2019-Oct-01 10:00 AEST
The 20th to 22nd of September 2019 was the 7th Alakajam 48 gamejam. Theme suggestions are submitted by the community, and through a mysterious but possibly democratic process, a single theme is chosen and used by all participants to create a game from scratch. After my theme suggestions were rudely eliminated in an early voting round, I pinned my hopes on 'Bird' being selected. That didn't happen, and instead the mob voted for 'Tower'.
I try and be indifferent to the selection of themes in gamejams - I really don't believe there is such a thing as a 'bad theme', but I do have my preferences. This is especially true when it comes to playing the games other participants have made - certain themes tend to result in a lot of very similar games, and nobody wants to spend the post jam voting period playing 50 'platformer where you can invert gravity' games. I felt like 'Bird' would have resulted in a much wider variety of entries.
Anyway! My initial idea was some kind of assassination simulator where you would perform politically motivated state sponsored murders of persons in a skyscraper (that's the tenuous theme link to 'Tower'), but my partner didn't much like the sound of that and so instead I decided to make something our four year old child could play.
I decided almost immediately to try a Tricky-Towers inspired physics stacking game, and so picked Godot for its combination of apparently mature 2D engine and integrated physics engine, instead of trying to slap box2D into a custom engine or even worse - write my own physics engine during the jam.
I'm glad I took this route - normally in game jams I 'roll my own' as much as possible, which leaves very little (if any) time for nice media assets or polish. Working with 2D in Godot proved very straightforward, and even the physics engine was fairly simple to bend to my will.
The screenshot above shows the POOP mechanic - a hidden meter fills as the player builds their tower, eventually allowing them to glue a cluster of birds together with 'bird poop', causing them to function as a single rigid physics body. This helps solidify the tower, but more importantly it simplifies the physics simulation which would otherwise quickly become chaotic when large numbers of birds are moving and colliding simultaneously.

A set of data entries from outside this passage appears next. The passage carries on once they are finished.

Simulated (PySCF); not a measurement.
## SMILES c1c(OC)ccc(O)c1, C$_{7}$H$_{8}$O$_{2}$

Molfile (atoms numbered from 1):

Having more time for things beyond implementing an engine and the basic mechanics was a lot of fun, and I even had time to spend on music, almost always relegated to lowest priority in past jams. The soundtrack is fairly short and repetitive, but I'm pleased with it and my son hums it to himself, which is high praise indeed. You can hear it in this quick trailer I threw together to promote the game on twitter.
Hopefully I'll allow myself to sometimes work on simple game ideas in future jams, and produce more polished entries - but perhaps with less poop.